MUSIC SAVES |
Note, only songs that one can find on Spotify count. It has been a good year so far, for pop and indie music... new Shins, and Depeche Mode albums in the same month as the first album from The Jesus and Mary Chain in 19 years can hardly be said to be a bad time.... so, counting down from Number one, in anti-climactic order.... here goes.... the 11 best songs so far, for 2017.... (and be careful, what with the allusions to a decade now as long ago as the 50s was to the Reagan era, this might be the best of 1987).
1. 'Love' - Lana Del Rey
Arguably her best song - and, like all her songs - a microcosm of her entire canon - like Dylan Thomas', her work is always imploding inwards to achieve a sort of Ur-perfection of its own self-style.
2. 'Doomsday' - Ryan Adams
It is unclear who Adams thinks he is - this song sounds as if Bruce Springsteen had decided to rip-off Tom Petty. That being said its metaphysical conceits, and references to Dante are lovely, and the overall achievement is to generate a classic American rock song of rustbelt heart-break.
3. 'Crying On The Bathroom Floor' - MUNA
I have done this, have you? Sounding like 'Sweet Dreams...' had been slowed down like a sex-robot doused in an acid bath, the whole synth-sound melts into a mournful expression of utter loss. Beautifully cold and sad. A pure class-A coming down track.
4. 'Feel It' - Georgia
In similar vein, the cold, stabbing synth lines from this song could be from Men Without Hats, 1980. But the vocals and pop nous are Robyn's. A haunting dance track with an angry core of noir.
5. 'Going Backwards' - Depeche Mode
Arguably the most didactic track on a major new album - the band's best in 20 years - this is still startling for its misanthropy and bitterness. You might think a band whose leitmotif is kinky sex-play might be counted among those revelling in the end-times of the BrexiTrump Era. But no, they actually mourn for a time when we were not cavemen, and had something "inside". Oddly powerful, vintage DM.
6. 'Automaton' - Jamiroquai
This track is a bizarrely perfect melange of early 80s tropes, beeps and blips in place, Billy Idol references, and a few Mr Roboto echoes... you actually expect a flock of seagulls to gust in. A fun retake on the new digital age, and hugely danceable, with undertones of ennui and isolated sadness.

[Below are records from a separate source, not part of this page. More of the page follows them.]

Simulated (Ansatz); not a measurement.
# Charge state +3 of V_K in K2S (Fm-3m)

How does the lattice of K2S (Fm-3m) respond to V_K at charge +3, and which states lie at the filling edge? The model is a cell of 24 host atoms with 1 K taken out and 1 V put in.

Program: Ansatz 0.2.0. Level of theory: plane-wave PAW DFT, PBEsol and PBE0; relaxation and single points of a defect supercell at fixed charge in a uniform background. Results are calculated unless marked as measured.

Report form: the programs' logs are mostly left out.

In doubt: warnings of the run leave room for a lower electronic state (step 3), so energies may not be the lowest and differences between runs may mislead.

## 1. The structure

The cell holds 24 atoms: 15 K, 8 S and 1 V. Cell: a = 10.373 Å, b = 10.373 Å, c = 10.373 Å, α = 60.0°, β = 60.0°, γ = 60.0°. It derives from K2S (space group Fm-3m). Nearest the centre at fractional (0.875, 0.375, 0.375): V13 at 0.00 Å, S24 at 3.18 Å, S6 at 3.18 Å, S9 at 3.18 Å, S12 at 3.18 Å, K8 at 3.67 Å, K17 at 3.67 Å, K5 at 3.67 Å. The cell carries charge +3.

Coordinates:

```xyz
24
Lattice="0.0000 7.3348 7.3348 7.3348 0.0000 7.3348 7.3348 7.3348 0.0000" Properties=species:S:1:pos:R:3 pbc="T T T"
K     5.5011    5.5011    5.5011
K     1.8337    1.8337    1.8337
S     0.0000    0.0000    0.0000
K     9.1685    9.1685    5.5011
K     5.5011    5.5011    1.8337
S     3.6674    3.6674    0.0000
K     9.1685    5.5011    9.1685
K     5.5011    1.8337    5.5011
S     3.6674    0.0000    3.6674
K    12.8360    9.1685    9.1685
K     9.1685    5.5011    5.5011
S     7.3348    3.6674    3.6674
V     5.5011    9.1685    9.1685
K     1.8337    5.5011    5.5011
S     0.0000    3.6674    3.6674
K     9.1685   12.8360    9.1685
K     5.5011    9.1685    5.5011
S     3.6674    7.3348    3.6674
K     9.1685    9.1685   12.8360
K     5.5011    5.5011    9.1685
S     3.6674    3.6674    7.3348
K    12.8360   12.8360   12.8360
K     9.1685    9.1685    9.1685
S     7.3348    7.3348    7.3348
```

7. 'Can I Sit Next To You' - Spoon
Speaking of 80s, who expected Spoon, those cool journeymen of American indie, to craft a tune vaguely in hock to Peter Gabriel's classic hits from So? Anyway, this is as smooth, slinky and sexy as INXS at their best. Retro? You mean, the new normal? No problem.
8. 'B.H.S.' - Sleaford Mods
This is the song that most resembles, in terms of moral and cultural import, 'Ghost Town' during the Thatcher era. It means British Home Stores - a massive chain closed by a greedy set of hedge fund managers and knighted entrepreneurs, leaving thousands of workers marooned without proper pensions after decades of loyal service. In short, this is a political song. However, it is insanely catchy, in a DIY fashion that makes many punk ancestors appear like Prokofiev in terms of complexity. It sounds like a drum machine and a few angry lads who never had a chance. But it is stirring, funny, and hugely critical. The Brexit anthem.
9. 'Bad Bohemian' - British Sea Power
A band with a great name, and no discernible pattern of hits or misses (who are their fans?), they've been around for years (featuring in a top list way back in the last decade here) - and here, in yet another 80s nod, they've written a great new New Order song - and inflected it with their own whimsy and craftsmanship.
10. 'Evermore' - Granddaddy
Immensely moving, ennobling pop-rock tune from an American indie band that sounds like autumn creeping over the summer like an opiated whisper. "This was never yours"... ghosts of a Beach Boys track that fell into a muddy creek and drowned haunt this classic slice of Americana.
11. 'All Things Pass' - The Jesus and Mary Chain
Instantly among their best, sleaziest, most inspiring songs - and indeed, up there with the finest alternative/indie tracks imaginable - this dark, clever, and pure rock joint - regretting vows and drugs taken, "girls touched", fearing death and the relinquishing of sins in equal measure - this is a classic lament to be saved, but not just yet.... as if The Ramones and The Bunnymen were rutting in a cavern.
SOME HONOURABLE MENTIONS: Sofi Tucker's 'Johny' is Gallic pop bliss; Priests express the shock of the post-truth era with 'Nothing Feels Natural'; Goldfrapp return with their utopian synth-pop in 'Anymore' - their best song in half a decade or more; and Sundara Karma create an anthemic slice of Springsteen apple-pie pop with 'Olympia'.